I’ve put off saying this for about ten years, but it’s gotten to be too much. “Sorry” to you good gunsmiths. I know you’re out there. I’d say that you know who you are, and I’m sure you do, but the problem is; the bad ones also think they’re the good ones. They’re super good, even. That’s always the way it works. I began to realize this some time in the 1970s when I was in the early stages of my career as a musical instrument mechanic with an alternate career as a live sound mixer (“technician” or “engineer”, respectively, for those who feel it needs to sound exciting and hard to reach).
The really smart sound engineers could quote you all the specs of every piece of gear they had. They could recite from memory the center frequencies of all 31 bands of a graphic equalizer, for example. After they had everything all set up and the system response tweaked using the pink noise generator with the front-of-house EQs, monitor EQs and active crossovers, when the performance actually started (which is when the real job of actually making it all sound good actually begins) they’d turn around satisfied, sit down, and have a sandwich and a little chat about sweet nothings. Man, those guys were really smart, and they often made sure everyone around them understood that they were smart. Why, they went to college, and stuff, don’t you know?

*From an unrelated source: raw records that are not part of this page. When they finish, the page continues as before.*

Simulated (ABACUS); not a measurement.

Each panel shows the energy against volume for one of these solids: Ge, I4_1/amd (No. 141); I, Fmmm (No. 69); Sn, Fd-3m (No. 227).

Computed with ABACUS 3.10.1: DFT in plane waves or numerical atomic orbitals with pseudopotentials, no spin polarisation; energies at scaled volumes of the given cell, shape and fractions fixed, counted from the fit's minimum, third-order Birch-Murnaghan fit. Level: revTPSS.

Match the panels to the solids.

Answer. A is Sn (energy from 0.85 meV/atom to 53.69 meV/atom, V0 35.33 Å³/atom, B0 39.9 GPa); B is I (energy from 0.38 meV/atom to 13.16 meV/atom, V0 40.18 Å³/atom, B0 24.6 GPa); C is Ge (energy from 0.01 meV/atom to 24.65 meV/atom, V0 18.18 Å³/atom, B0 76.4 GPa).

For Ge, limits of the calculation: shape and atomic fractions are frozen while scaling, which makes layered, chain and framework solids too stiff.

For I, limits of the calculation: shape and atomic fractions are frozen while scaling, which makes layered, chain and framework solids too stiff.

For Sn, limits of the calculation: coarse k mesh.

It seems we get an inordinate proportion of failed or stalled UltiMAK mount installations, an inordinate number of misunderstandings of how the system works, from, you guessed it– gunsmiths.
Apparently, they know and understand far too much to be bothered with reading and following the instructions. Even when they contact me about this or that perceived problem, they are too smart to accept my explanations. They, you see, understand mechanics better than the person who designed the system, built the first prototypes using hand tools and common power tools in a musical instrument shop, did the majority of testing, wrote most of the patent claims, and used the system for over ten years. They tell me all the reasons why it can’t possibly, ever work, why my hands-on experience is wrong, why the experience of over ten thousand users of a single model is all wrong, and how I’m being a dumb jerk for suggesting they might just go ahead and follow the simple instructions to the letter anyway and then see how it goes.
Since an inordinate number of damaged mounts have come from such gunsmiths also (again, because they are smarter and more experienced) I have to wonder how many of them go on to become politicians, city administrators, professors, or left wing community organizers. There is an uncanny set of parallels.